This project was a study at San Jose State University in 2014 for the Center for Applied Mathematics, Computation, and Statistics (CAMCOS). The project was sponsored by NASA Ames Research Center.
Contributors:
Given a set of points, how can we determine the geometry and topology of those points? What shapes do you see? What if I told you that these dots actually formed letters (obviously with some dots missing)? With that knowledge, would you be able to identify the letters that these points form? Of course it is almost impossible with so few points. But the more points we have, the easier the task becomes. And at some point, our eyes and brains can link clusters of points to familiar letters that we have seen in our past.

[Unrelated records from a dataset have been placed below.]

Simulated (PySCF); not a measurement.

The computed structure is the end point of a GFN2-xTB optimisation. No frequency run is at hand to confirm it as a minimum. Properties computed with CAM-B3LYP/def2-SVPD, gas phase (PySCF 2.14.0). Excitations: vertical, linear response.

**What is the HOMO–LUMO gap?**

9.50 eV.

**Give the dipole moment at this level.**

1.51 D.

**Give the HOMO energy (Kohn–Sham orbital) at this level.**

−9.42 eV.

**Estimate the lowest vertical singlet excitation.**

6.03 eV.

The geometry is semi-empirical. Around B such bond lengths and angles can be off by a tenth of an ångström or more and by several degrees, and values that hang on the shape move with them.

The question is, how do we train the computer to do the same? To do this, We want to be able to say which points should be connected to one another. We want to identify areas of thick point distributions and classify them separately from thin distributions. We want to see how many holes are in the data (the N has no holes and the L has two). In this project, since we only have one universe and only one point distribution, we can only use unsupervised learning to make sense of the our data.
The data we are working with is a subset of 134,000 galaxies from the Sloan Digital Sky Survey (SDSS DR7), which is data collected from the 2.5 m telescope at the Apache Point Observatory in New Mexico. Each object here is an entire galaxy like the milky way, composed of hundreds of billions of stars like our sun. As we fly through the data, you might get a sense of structure – what some call the “cosmic web”.
There appear to be over-dense and under-dense regions. Our goal is to characterize the geometry and topology of this data set is to identify structures.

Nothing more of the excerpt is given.